Tire Safety

Tire Safety

If your tires are old enough to be in first grade you need to replace them.


According to recent statistics 11,000 accidents a year are caused by tire failure. More than 10,000 people are killed in rollover accidents each year. In fact, 1/3 of all vehicle fatalities happen in rollover accidents. Tire failure is a major factor in rollover accidents.


One reason tires fail is because they are old. Tires that are six years old or older are more likely to experience blow outs than newer tires. The risk of blowout increases significantly every year over six years of age.
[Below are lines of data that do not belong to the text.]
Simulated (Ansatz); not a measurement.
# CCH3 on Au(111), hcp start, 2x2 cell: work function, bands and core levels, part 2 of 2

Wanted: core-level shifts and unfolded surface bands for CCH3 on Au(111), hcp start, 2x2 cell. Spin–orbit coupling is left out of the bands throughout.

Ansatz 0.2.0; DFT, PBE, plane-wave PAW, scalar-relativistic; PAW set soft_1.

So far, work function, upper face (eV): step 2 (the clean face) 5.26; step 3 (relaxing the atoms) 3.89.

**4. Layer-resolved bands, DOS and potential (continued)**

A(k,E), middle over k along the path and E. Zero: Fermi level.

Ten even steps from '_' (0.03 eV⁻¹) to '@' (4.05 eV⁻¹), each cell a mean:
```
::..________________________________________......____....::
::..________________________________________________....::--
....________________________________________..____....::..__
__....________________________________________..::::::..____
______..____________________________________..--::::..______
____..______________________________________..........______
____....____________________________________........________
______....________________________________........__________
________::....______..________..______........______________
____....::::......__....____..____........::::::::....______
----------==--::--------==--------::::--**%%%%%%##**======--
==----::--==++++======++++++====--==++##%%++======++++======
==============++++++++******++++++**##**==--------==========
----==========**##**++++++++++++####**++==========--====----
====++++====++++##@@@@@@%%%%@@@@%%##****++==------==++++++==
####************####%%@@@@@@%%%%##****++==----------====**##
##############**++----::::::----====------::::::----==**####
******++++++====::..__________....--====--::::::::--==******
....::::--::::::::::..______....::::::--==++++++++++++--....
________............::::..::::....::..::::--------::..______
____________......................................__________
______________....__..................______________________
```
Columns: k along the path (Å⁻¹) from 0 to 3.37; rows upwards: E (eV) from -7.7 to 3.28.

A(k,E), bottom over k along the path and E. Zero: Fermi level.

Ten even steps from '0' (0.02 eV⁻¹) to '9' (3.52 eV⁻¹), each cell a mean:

Besides checking your tire’s tread, inflation, wear, alignment and looking for lumps on the sidewalls of your tires, you should also check the date of your tires. All tires have a Department of Transportation (DOT) manufacturing code on them. Look for the four digit number on the sidewall of your tires next to the "DOT" stamp. The first two digits of the four indicate the week of the year the tire was made. The last two digits tell you the year of manufacture. So, "2115" would indicate the tire was made the twenty-first week of the year 2015. If you have a tire with a three digit code, that tire was made before the year 2000. "219" in that case would mean the twenty-first week of the year 1999 or 1989.


If your tires are six years old or older, you should think of "retiring" them and getting a new set. And now you know how to make sure the tire dealer is selling you younger tires.